I would like to know if the statement and my proof are correct, as this seems surprising to me.
Let $G$ be a group of order 24 without normal sylow subgroups.
From sylow theory, $n_2=3$, $n_3=4$. Let $G$ act by conjugation on its sylow $3$-subgroups with the corresponding homomorphism $\phi : G \to S_4$.
The action is transitive from sylow's theorems.
Further, a sylow $3$-subgroup cannot normalize any other sylow $3$ subgroup, thus any element of a sylow $3$ subgroups acts as a 3-cycle on the sylow subgroups not containing it.
Taking the square of such an element results in the inverse $3$ cycle. Thus, $\phi(G) \le S_4$ must contain all $3$-cycles in $S_4$, so it contains $A_4$. It is left to prove that it equals $S_4$.
Assume by contradiction that $\phi(G) = A_4$. then $\phi$ has a kernel of order 2. So there is a single nontrivial element in the kernel, $z$. Since $\left< z \right>$ is the kernel of $\phi$, it is normal in $G$. Consider $G/\left<z\right>$: Since $\left< z \right>$ is normal in $G$, it is contained in all three $2$-sylow subgroups of $G$. From the lattice isomorphism theorem, we can conclude that there are three $2$-sylow subgroups of $G/ \left< z \right>$.

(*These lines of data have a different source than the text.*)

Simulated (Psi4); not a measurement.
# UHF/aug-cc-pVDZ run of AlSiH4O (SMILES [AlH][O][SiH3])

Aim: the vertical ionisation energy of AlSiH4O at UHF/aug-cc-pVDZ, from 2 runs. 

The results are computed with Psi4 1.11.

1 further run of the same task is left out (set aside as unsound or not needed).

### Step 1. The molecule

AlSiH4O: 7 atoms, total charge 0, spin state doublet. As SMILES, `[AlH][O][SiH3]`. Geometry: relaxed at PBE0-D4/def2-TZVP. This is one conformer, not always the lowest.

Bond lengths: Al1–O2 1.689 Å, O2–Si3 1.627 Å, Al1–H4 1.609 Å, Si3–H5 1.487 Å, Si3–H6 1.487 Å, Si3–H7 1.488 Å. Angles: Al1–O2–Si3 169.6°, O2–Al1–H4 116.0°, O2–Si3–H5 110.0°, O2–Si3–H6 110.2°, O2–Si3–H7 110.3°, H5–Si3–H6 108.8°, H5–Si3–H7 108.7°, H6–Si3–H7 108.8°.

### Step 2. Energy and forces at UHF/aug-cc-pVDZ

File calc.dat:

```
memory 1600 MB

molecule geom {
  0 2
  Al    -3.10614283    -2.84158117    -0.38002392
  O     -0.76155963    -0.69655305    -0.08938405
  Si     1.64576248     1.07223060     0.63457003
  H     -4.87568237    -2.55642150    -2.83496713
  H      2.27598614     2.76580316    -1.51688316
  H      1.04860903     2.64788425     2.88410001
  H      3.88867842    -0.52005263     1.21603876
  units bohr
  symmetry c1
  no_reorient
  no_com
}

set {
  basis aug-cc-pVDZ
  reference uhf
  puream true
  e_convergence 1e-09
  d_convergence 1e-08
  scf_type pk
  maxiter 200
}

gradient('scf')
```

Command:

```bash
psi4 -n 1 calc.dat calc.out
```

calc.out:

It is simple to prove that all groups of order 12 must have some normal sylow subgroup (via counting elements). Thus, $G/ \left< z \right>$ must have a normal sylow $3$-group. Thus the images of the four $3$-sylow subgroups of $G$ under the natural projection must be equal. Thus, there are four distinct elements of $G$ whose class in $G/ \left< z \right>$ is equal, which is absurd as $ | \left< z \right> | = 2$.
Is my proof correct? Alternative proofs are welcome.